NOW, THEREFORE, for and in consideration of the terms, covenants and conditions contained in the said Escrow Instructions, which Instructions are a binding contract by and between the parties hereto, and for and in consideration of the mutual promises, covenants and conditions herein contained, it is mutually agreed as follows: [emphasis in original]
1. During the term of the said note and mortgage from John E. and Mary Lou Smith to Lazy V-P Ranches, Inc., the said John E. and Mary Lou Smith shall continue to have grazing rights on the remaining six hundred (600) acres of Patented land owned by Lazy V-P Ranches, Inc., said lands being located in Townships 7 and 8 S, Range 16 E, GSRB & M, Arizona, along the San Pedro River and within the current fence lines of the Willow Springs Ranch. Lazy V-P Ranches, Inc., contemplates disposing of this 600 acres, more or less, of Patented lands before the said note and mortgage are fully paid and/or satisfied. If Title is acquired to these 600 acres by the State of Arizona, Lazy V-P Ranches, Inc., agrees to exercise its preferential right to lease these lands, if any, and thereafter to assign the State Lease, or Leases, to Mr. & Mrs. Smith, without additional compensation. If, because they hold the adjoining State Leases, Mr. & Mrs. Smith have a better and prior right to lease these lands, Lazy V-P Ranches, Inc., agrees to assist Mr. & Mrs. Smith in any way possible to facilitate Mr. & Mrs. Smith’s acquisition of these State Leases. If the Exchange with the State of Arizona for the 600 acres, more or less, of Patented land is not approved, or for anv reason fails or is withdrawn, then Lazy V-P Ranches, Inc., agrees to sell to Mr. & Mrs. Smith and Mr. & Mrs. Smith agree to purchase the said 600 acres of land, more or less, at a price of $24,000.00, said price to include all improvements together with waters, water rights and other appurtenances to the said 600 acres.
If the Exchange with the State of Arizona is not consummated at the time the purchase price under said Escrow No. 06016596-0 is paid in full, then Lazy V-P Ranches, Inc., will sell and Mr. & Mrs. Smith will buy the said 600 acres, more or less, at a price of $24,000.00, said price to include all improvements, waters, water rights and appurtenances thereto to the said 600 acres. The terms of this sale shall be 28% down in cash and the balance in seven equal annual installments, together with 7% per annum interest in addition to principal.
2. Lazy V-P Ranches, Inc., shall continue to have stock-watering rights from the Tunnel Spring and Well located in the EV2 of Section 3, Township 8 S, Range 15 E, the said Tunnel Spring and Well being part of the State leased lands being assigned by Lazy V-P Ranches, Inc., to John E. and Mary Lou Smith. This right shall continue until the said note and mortgage are fully paid and satisfied.
3. John E. and Mary Lou Smith shall have stockwatering rights from the Cow-head waters located in the WV^SWVi of Section 23, Township 7 S, Range 15 E, which waters are necessary to effectively graze some of the lands being purchased by Mr. & Mrs. Smith from Lazy V-P Ranches, Inc. This right shall continue until the said note and mortgage are fully paid and satisfied.
The aforementioned Tunnel Spring and Well and the Cowhead waters are located on State lands, but it is the intention of the parties hereto to allow the continued use of water for stockwatering purposes from these wells, springs and waters as set forth in paragraphs 2 and 3 next above despite the fact that they may be a part of the lands being assigned under the said Escrow.
This Agreement shall be binding on the heirs, executors, administrators and assigns of the parties hereto.” (Emphasis added)
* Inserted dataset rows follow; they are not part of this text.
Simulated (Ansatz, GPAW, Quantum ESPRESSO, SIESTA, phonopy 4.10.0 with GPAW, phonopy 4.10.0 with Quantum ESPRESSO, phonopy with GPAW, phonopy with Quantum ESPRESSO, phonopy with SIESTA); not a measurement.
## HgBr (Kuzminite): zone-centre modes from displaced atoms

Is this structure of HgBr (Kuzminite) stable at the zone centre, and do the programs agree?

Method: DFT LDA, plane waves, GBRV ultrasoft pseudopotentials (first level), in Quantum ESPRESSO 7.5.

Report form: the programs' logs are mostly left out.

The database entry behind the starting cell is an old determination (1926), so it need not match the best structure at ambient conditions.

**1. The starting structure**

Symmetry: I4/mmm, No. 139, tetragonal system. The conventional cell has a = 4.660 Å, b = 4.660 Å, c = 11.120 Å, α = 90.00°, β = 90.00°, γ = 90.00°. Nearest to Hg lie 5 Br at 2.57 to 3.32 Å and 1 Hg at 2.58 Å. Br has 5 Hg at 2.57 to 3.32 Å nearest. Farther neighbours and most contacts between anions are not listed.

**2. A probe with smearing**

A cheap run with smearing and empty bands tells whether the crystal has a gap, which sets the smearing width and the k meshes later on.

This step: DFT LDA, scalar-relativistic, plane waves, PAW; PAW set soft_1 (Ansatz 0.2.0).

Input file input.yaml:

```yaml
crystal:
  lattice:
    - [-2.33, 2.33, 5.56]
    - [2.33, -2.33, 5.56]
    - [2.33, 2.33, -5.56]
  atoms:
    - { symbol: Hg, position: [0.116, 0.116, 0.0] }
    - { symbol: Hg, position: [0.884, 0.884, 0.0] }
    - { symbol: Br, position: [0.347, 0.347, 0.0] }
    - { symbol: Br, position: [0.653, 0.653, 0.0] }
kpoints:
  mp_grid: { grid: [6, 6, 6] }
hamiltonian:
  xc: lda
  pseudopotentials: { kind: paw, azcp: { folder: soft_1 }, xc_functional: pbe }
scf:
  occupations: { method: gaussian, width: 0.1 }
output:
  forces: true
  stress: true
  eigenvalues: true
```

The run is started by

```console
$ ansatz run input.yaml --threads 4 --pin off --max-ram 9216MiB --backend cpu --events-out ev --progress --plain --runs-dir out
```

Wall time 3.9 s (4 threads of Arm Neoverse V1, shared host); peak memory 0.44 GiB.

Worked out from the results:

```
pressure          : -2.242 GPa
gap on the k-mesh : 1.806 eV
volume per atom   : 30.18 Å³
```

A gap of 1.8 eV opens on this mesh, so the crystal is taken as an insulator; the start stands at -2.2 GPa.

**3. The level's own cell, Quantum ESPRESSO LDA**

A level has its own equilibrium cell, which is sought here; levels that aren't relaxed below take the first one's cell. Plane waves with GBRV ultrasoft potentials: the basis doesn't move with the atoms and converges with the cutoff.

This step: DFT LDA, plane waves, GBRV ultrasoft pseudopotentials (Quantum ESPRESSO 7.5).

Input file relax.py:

This agreement was amended in 1974 to provide for a more accurate description of *140the 600 acres. In 1975, the Arizona State Land Department was notified of the existence of the agreement and the amended legal description.

After filing the exchange application in 1972, Lazy V-P, and its successor, Melson, amended the application several times, always decreasing the acreage involved, but always keeping the 600 acres in the amended applications. In the seventh year after filing, on February 23, 1979, the state land commissioner entered his order rejecting application 61-14 and all amendments thereto. He further entered an order reclassifying the state land described in 61-14, thus leaving no identifiable state lands available for the proposed exchange.

Melson sought a rehearing of the order denying the exchange which was denied on February 23, 1979, and on April 9, 1979, Melson filed notices of appeal of both the order denying the exchange and the order denying the petition for rehearing. Melson did nothing further to perfect the appeals of these orders. He did not file a notice of appeal of the order re-classifying the state land.

On April 20,1979, Smith tendered to Mel-son escrow instructions and demanded performance of the land sale contract contained in the agreement. This tender was refused by Melson. Five days later, Melson delivered a letter to the state land department proposing the transfer to the state of the title to the 600 acres and receiving in return a four-year extension on the term of an existing state lease held by Melson. This proposal was not acceptable to the state.

The next day, Melson submitted another proposal to the state land department. In this proposal, he offered to deed the state the 600 acres in return for a one-year’s rental credit on two existing grazing leases held by Melson and a new ten-year grazing lease on an unidentified section of state land. This letter was not considered by the state land department to be an amendment of application of 61-14. However, it triggered negotiations between the state and Melson, which resulted in the state accepting a proposal whereby it agreed to accept the 600 acres in exchange for a one-year, rent-free extension of a grazing lease. Mel-son also agreed to dismiss his notices of appeal.

I believe that the majority has engaged in an unwarranted re-writing of the contract rather than merely interpreting it. At the time this agreement was entered into, the parties knew that application 61-14 was pending before the state land department. The agreement uses the word “the Exchange.” It also states that, “If the Exchange with the State of Arizona for'the 600 acres, more or less, of Patented land is not approved, or for any reason fails or is withdrawn ...” Lazy V-P Ranches, Inc., agrees to sell the land to the Smiths. It is clear to me that what is referred to in the agreement is the pending exchange application 61-14. The trial court and the majority have re-written this agreement to read: “any exchange” instead of “the Exchange” even though the majority apparently agrees with the trial court in its conclusion that the contract is unambiguous. It is also clear that the parties agreed that if application 61-14 or any amendments thereto did not result in an exchange of land, the Smiths were entitled to purchase it. The majority interprets the contract to read that if any exchange takes place, then the right to purchase the acreage is lost. If the parties had meant “any exchange” they could have easily said so.

I would reverse and remand the case with instructions to enter a judgment granting Smiths’ specific performance of the land sales contract embodied in the range and pasturing agreement.